Accor and Visa are to launch a new payment card as part of the relaunch of the ALL loyalty programme.
Accor said that it expected the partnership to be a “huge boost” to the group, in addition to driving membership growth and engagement.
The pair said that the card would offer members “tailored rewards based on customer preferences and the ability to earn more loyalty points when staying at an Accor property or when making purchases”.
Sébastien Bazin, chairman & CEO, Accor, said: “Partnering with Visa will be a huge boost to Accor as we embark on the shared journey to develop an innovative co-branded payment card. This new initiative will provide unmatched benefits to our members and reinforce the success of our ALL loyalty programme by increasing our member base driving additional engagement and giving each member incentives to stay with us more frequently and easily. The development of ALL is a major milestone for us, and in Visa we are very pleased to have found a partner which shares our passion for delivering everyday rewards and recognition.”
The group previously had a co-branded credit card in Indonesia with CIMB Niaga Bank,
The announcement came one year after Accor announced plans to invest €225m over two years on loyalty, partnerships and brand marketing. The group forecast a 10 percentage point increase in contribution to turnover from the loyalty programme increase, €100m in partnership revenue (from €6m) and three point revpar increase. The company said that it planned to increase its number of partnerships, after Bazin described such programmes as “about half what other competitors have”.

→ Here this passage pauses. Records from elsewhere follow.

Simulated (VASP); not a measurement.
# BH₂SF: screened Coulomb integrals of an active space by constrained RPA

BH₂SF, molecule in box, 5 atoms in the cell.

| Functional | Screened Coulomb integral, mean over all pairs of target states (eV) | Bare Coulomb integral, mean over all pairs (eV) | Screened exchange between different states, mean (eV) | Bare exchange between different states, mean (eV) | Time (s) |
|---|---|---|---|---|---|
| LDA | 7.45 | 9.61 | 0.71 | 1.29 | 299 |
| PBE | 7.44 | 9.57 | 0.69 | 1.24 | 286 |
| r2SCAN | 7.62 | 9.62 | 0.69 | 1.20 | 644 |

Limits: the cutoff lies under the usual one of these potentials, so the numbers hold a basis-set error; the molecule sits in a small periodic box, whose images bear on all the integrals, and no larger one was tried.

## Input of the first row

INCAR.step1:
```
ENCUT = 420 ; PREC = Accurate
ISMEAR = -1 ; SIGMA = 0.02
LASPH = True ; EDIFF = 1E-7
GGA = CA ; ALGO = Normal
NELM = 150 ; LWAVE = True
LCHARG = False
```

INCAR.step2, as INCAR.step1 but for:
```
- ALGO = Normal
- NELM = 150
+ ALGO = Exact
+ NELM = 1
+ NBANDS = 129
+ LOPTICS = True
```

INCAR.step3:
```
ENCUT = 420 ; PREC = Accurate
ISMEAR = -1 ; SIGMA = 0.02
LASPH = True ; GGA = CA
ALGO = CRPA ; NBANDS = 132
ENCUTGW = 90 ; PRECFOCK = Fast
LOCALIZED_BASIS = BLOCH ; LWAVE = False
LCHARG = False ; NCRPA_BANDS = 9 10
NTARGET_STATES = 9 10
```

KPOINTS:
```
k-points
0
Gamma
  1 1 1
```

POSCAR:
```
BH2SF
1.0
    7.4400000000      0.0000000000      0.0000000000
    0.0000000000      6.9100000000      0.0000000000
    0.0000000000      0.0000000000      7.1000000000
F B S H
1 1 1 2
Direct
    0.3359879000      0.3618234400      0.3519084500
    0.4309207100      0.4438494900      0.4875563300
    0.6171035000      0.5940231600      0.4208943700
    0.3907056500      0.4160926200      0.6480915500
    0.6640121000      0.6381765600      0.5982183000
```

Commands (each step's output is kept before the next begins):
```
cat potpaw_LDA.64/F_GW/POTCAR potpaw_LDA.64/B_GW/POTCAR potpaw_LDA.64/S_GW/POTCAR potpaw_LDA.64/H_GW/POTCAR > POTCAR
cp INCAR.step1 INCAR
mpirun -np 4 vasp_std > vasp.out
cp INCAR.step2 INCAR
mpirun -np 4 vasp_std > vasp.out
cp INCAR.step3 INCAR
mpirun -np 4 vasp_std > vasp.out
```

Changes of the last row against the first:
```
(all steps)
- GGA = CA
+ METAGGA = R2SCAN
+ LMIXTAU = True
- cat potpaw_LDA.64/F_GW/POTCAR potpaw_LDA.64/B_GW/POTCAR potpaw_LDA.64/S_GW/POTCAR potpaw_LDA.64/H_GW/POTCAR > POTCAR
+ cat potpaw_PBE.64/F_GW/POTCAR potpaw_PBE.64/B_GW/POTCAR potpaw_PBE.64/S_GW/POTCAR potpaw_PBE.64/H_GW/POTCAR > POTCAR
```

He said: “I want to have tens of millions coming from partnership, but partners only come if they see your brand. No partners from credit cards, from car rentals, from aviation will connect with you, with Le Club Accorhotels because you never see Le Club Accorhotels, only those who have the card.”
Last year saw Marriott International launch its Marriott Bonvoy credit cards with Chase and American Express, which it described as being designed with the premium and the luxury segment in mind, along with small business. Later in the year it launched a no-fee Marriott Bonvoy credit card for members.
Stephanie Linnartz, EVP & global chief commercial officer, told attendees of its security analyst meeting: “Nearly half our members reside in North America, where we also have the vast majority of our co-brand credit card holders and spend.”
The group said that, in 2018, with the benefit of renegotiated terms with its financial partners, credit card branding fees delivered $380m, a figure which was expected to reach between $410m and $420m in 2019. Linnartz said: “Not only have these renegotiated terms delivered higher branding fees but they have significantly lowered credit card processing costs at our hotels, to the benefit of our owners.
“Card holders are more engaged, and they are more loyal, and they are more likely to book direct. In fact, last year co-brand cardholders booked approximately three times more room nights at Marriott International than non-cardholders. In 2019, we expect to market the Marriott Bonvoy co-brand card more aggressively than in the past, both on-property and through our various distribution channels.”
CFO Leeny Oberg said that franchise fees earned from the co-branded credit card programme represented over 10% of total gross fees, illustrating, she said: “the power of our loyalty programme and hotel brands”.
Oberg added that the amount received from the programme was higher than that recorded “and the vast majority of that goes to support the Marriott Bonvoy programme, including the cost of the points issued to cardholders. The total amount received from our credit card partners is directly related to the number of cardholders and their monthly spend on the credit cards and the corresponding points that they earn.”
Insight: Accor has been bubbling this partnership up for some time as part of efforts to relaunch ALL as a real-life loyalty programme with all the grown-up accoutrements that one would expect and, it hopes, the revenue to match it.
When lunched its no-fee Bonvoy card, Marriott International did so in the US and Arne Sorenson, president & CEO, said: “Not to be too much of a downer, but the interchange fees outside the US are on average dramatically lower, and so the economics associated with credit cards is quite different.” Accor, one notes, are not as massive in the US as in other geographies and this is, of course, this hack’s cue to comment about they should be merging with Marriott and be quick about it.
Times they are a changin’ in credit card land. Traditionally high charges in markets such as the US have led to consumers grinding their teeth and, with fintech smelling blood in the water, other options are available. But if it doesn’t bring in screeds of cash, will the ALL card deliver screeds of bookings from loyalty members instead? We have yet to see the terms and how much they might appeal to potential cardholders.
This is one box ticked on efforts to prove to grumbling shareholders that the company has a decent plan and that the plan doesn’t involve hiving off its luxury brands. It may have to take a more convincing step - we hear this might involve Rotana. We await Thursday’s results, hands clasped in eager anticipation.